Leading economists have predicted successive interest rate rises on the cards for coming months, despite a softening of language from the Reserve Bank’s governor.

The Reserve Bank lifted the official cash rate to 3.6 per cent last week, the 10th month in a row interest rates have risen.

While the bank’s governor Philip Lowe indicated a pause on interest rates was possible, Westpac’s chief economist Bill Evans said it was unlikely it would take place.

Mr Evans said a further two rate hikes were on the cards in both April and May.

He indicated upcoming unemployment and inflation figures would be too uncertain to predict to say for sure an interest rate pause was likely.

“There is ample evidence that the governor favours a pause in April but the task is reliant on a series of volatile data reports and overseas developments,” Mr Evans said.

“The employment and monthly inflation indicators are both volatile particularly in the first two months of the year due to changing seasonal patterns.”

Dr Lowe said a pause on rates would occur if collective data suggested it was the right thing to do.

Economists are predicting a recovery in jobs figures during February, following the unexpected loss of 11,500 jobs from the market in January.

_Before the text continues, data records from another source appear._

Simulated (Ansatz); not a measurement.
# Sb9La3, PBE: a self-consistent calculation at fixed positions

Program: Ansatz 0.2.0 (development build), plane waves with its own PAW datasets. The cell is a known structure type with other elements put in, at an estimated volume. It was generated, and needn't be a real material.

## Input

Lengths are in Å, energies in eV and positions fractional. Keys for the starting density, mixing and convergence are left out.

Commonwealth Bank economists expect to see 45,000 jobs added to the economy when the data is released on Thursday with the jobless rate holding firm at 3.70 per cent and the participation rate lifting a touch from 66.5 per cent to 66.6 per cent. 

Economists from JP Morgan said the jobs data would take on extra significance given the looming interest rates decision.

“We forecast the jobless rate to tick marginally lower to 3.6 per cent, an improvement from the prior month but still two-tenths above the 2022 low,” the forecast said.

“We expect another 25 basis point hike next month, though there remains a risk that this is held back to May, after the CPI report.”

The Australian Bureau of Statistics will also release its monthly business turnover and household spending indicator on Tuesday.